PHP, MySQL, Efficient tag-driven search algorithm

I'm currenlty building a webshop. This shop allows users to filter products by category, and a couple optional, additional filters such as brand, color, etc.
At the moment, various properties are stored in different places, but I'd like to switch to a tag-based system. Ideally, my database should store tags with the following data:
product_id
tag_url_alias (unique)
tag_type (unique) (category, product_brand, product_color, etc.)
tag_value (not unique)
First objective
I would like to search for product_id's that are associated with anywhere between 1-5 particular tags. The tags are extracted from a SEO-friendly url. So I will be retrieving a unique strings (the tag_url_alias) for each tag, but I won't know the tag_type.
The search will be an intersection, so my search should return the product_id's that match all of the provided tags.
Second objective
Besides displaying the products that match the current filter, I would also like to display the product-count for other categories and filters which the user might supply.
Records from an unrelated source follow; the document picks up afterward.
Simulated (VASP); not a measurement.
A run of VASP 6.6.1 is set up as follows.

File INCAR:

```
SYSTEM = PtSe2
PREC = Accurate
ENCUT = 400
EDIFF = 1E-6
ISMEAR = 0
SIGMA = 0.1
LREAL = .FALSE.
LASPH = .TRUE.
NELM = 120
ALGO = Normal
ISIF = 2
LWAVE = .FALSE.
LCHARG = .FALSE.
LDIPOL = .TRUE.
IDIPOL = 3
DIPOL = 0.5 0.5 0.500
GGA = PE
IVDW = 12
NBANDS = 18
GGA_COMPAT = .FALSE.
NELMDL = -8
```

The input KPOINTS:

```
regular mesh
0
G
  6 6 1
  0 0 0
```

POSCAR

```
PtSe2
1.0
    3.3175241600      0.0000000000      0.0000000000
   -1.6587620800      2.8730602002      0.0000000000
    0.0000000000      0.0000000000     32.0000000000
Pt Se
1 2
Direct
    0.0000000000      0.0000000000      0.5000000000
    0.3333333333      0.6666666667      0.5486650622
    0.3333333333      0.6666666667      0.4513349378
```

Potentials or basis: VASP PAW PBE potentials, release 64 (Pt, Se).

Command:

For instance, my current search is for products that match the tags:
Shoe + Black + Adidas
Now, a visitor of the shop might be looking at the resulting products and wonder which black shoes other brands have to offer. So they might go to the "brand" filter, and choose any of the other listed brands. Lets say they have 2 different options (in practice, this will probably have many more), resulting in the following searches:
Shoe + Black + Nike > 103 results
Shoe + Black + K-swiss > 0 results
In this case, if they see the brand "K-swiss" listed as an available choise in their filter, their search will return 0 results.
This is obviously rather disappointing to the user... I'd much rather know that switching the "brand" from "adidas" to "k-swiss" will 0 results, and simply remove the entire option from the filter.
Same thing goes for categories, colors, etc.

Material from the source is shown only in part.